Black-eyed Susans, My Fat Fanny!

This is not a black-eyed susan. The petals are obviously going to be white.

So, what the fuck is this and how did it get in my garden? Was there a mix-up in the black-eyed susan seed packing plant?

Is there still hope for some black-eyed susans later in the summer?

Will this turn out to be cool, so I don’t have to dig it all up?

Edited to add: Mike Byrd on Twitter has convinced me that these are Shasta Daisies. He says it’s strange that they’re on the verge of blooming so early, but that’s what they are. And I believe him.  Here’s what’s weird, though. These are grown from seeds that came out of a Rudbeckia packet. They have popped up exactly where I planted the Rudbeckia and, as you know, if you follow this blog, I had been assuming they were Rudbeckia.

I planted both r. golsturm and r. hirta, so I have hope that I may still get some black-eyed susans in July, when they bloom.

But still, it’s weird. I wonder how often mix-ups like that happen.

9 thoughts on “Black-eyed Susans, My Fat Fanny!

  1. Aunt B – I think (and I may regret this) Mike B is wrong. The foliage does not look like Shasta whcih has a wider less fern like leaf. I have them in front and back yard and they have not sent up flower stalks yet. I think you have some sort of Daisy but it does not look like Shasta to me.

  2. Ha, well, that makes it even more perplexing. Maybe it will be more obvious once they bloom what they are, but the whole thing is very strange.

  3. I think they might be oxeye daisies, which is even stranger, because I bought my rudbeckia from Burpee and they don’t even sell oxeye daisies.

  4. I second the doubts about them being shasta daisies. We have shasta daisies in our front beds and the leaves don’t look like that.

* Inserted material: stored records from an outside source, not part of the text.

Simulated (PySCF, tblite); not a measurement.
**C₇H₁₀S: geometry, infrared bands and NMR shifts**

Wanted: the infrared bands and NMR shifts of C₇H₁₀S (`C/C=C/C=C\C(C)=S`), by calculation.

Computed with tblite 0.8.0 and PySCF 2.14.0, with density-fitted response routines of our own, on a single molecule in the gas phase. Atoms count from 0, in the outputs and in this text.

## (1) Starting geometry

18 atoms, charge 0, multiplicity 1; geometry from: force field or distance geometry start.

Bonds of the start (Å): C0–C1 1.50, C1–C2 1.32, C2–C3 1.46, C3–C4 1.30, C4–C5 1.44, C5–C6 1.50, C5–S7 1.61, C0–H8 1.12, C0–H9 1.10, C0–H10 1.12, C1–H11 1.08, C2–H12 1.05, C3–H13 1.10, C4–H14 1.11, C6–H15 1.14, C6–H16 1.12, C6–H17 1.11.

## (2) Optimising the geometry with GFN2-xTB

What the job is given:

  5. They might be ox-eye daisies. I’ve grown them and they bloom early. They’re also excellent re-seeders, so deadhead them faithfully if you don’t want them to multiply on you. I like them. They bloom on slender stems and are, I think, very graceful. But they’re not what you ordered.

  6. I am no good at identifying daisies, but I can testify that seed mix-ups happen time to time. My neighbor ordered carrots for her urban garden – I don’t know what type, but conventional-looking orange carrots that grow straight down. The carrots that grew instead were round, like radishes! They were funny to look at but disappointing.

  7. Daisies are weird. We bought a very hearty looking one in a pot. followed all the directions for it, and watched it grow progressively more sickly and then die over the course of the spring and summer. Since we were a little lazy about that part of the lawn we never dug it up or did much of anything about it. Now it is back and looks pretty much like your picture except no buds yet because it is still pretty cool up here.

    But it is odd because we watched that thing decompose last August…but apparently that didn’t include the roots.

  8. Super Genius,
    That’s not really that uncommon. If conditions change suddenly (such as being transplanted to an area significantly different than where it had been) alot of plants will lose their current foliage but have it grow back the next season.